The name is absent



First, there is a clear gender distinction between formal and informal modes of civic
participation. Men tend to report more participation in formal modes, whilst women’s
civic participation was more local and family-oriented. Learning gave them the
confidence to take part in such activities - confidence even being needed to enable
more than one grandmother to offer to look after the grandchildren - or to go beyond
them to wider issues or a less local remit (see Danielle above on Nottingham health
action). It also, as we shall see with Juliet in the next section, enabled them to validate
the skills they acquired, and begin to mobilise and apply them in a wider context.

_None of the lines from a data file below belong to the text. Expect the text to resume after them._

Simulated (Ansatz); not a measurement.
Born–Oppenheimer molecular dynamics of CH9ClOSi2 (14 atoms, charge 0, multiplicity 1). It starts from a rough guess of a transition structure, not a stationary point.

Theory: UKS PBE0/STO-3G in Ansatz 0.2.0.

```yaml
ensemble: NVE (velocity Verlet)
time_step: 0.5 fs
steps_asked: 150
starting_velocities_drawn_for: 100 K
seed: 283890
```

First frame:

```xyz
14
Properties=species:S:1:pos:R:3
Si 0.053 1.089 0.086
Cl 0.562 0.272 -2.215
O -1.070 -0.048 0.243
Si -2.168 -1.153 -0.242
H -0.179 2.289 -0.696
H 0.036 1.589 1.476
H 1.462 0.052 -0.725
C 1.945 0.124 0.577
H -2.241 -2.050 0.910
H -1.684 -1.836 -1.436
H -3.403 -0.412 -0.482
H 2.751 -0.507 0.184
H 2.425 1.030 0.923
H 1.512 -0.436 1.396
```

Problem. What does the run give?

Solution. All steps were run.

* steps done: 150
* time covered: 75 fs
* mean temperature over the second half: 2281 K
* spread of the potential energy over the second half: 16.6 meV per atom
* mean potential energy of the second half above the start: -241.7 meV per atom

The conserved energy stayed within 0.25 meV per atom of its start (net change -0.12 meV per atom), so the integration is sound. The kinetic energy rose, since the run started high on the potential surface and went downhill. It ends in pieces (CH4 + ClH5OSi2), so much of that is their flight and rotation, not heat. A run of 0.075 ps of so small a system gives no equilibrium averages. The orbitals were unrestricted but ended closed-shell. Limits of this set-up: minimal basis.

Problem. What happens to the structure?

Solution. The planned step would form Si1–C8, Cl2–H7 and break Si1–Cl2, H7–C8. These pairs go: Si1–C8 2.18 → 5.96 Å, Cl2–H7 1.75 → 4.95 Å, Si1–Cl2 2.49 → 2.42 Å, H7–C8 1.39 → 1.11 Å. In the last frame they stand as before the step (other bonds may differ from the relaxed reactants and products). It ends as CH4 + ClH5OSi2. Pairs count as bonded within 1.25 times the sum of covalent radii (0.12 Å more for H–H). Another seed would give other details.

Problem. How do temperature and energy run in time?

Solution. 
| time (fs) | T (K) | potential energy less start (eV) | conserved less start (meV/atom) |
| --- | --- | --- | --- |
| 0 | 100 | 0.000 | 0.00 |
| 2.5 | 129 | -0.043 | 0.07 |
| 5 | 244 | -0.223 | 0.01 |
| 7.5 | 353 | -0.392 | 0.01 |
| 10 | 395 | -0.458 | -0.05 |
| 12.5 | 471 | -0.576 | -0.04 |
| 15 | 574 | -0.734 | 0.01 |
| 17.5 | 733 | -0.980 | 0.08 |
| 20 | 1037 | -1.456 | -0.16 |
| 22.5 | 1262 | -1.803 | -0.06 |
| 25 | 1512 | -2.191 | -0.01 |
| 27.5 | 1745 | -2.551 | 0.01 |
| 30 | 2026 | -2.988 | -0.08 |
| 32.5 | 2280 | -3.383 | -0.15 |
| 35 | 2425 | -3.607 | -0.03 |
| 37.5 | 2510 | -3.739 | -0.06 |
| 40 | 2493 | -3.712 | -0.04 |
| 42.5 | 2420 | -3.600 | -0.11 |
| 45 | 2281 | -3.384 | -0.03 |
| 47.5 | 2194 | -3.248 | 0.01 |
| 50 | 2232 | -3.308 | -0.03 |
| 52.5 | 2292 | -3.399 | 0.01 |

Also predictable, especially given the nature of our sample, was the age profile of
those who did take part in voluntary activity. Parents of young children have such
limited time that their activity tends to be limited to family and school. So it was older
people who reported more in the way of voluntary activity beyond these spheres -
though it would be a mistake to draw too sharp a dividing line between different
forms of civic activity.

However, we can illustrate a number of themes by contrasting two people who differ
on almost every variable - age, sex, class, sexuality - and examine the way they
deploy their time, knowledge and skills.

Since retirement, Tina, a middle-class widow, has been involved in a number of adult
education courses including economics, genealogy and exercise classes through the
University of the Third Age (U3A). By her own admission she does not like getting
involved with people and is a bit of a loner. Through U3A and her interest in
economics, she has taken over the running of an investment club and this is her form
of civic participation. Aside from the interest in economics and mathematics, she
describes the benefits as:

... it gets you out of the house. Which is a problem for the elderly .. And of
course you speak to people. I mean these are the main advantages. You get
some exercise and stop worrying about your own problems and complaints.
Anything that takes you out of your four walls . .

Although Tina describes one of the benefits of participation as forming friendships,
she happily lived an isolated existence despite her high levels of participation in
courses and groups:

I go to the classes and I’ll talk to anybody . I like going out and I like meeting
people on a friendly casual basis but I don’t have friends. They’re a pain in the
neck. I enjoy mixing and going to things but I don’t want to go into a real
neighbourhood. I would just like a more casual acquaintanceship . For myself
(community) doesn’t mean anything to me . I don’t rely on people for a social
basis at all . You see, I’m quite self-sufficient, and I don’t need other people,
actually, except on, as I’ve said to you, a casual basis.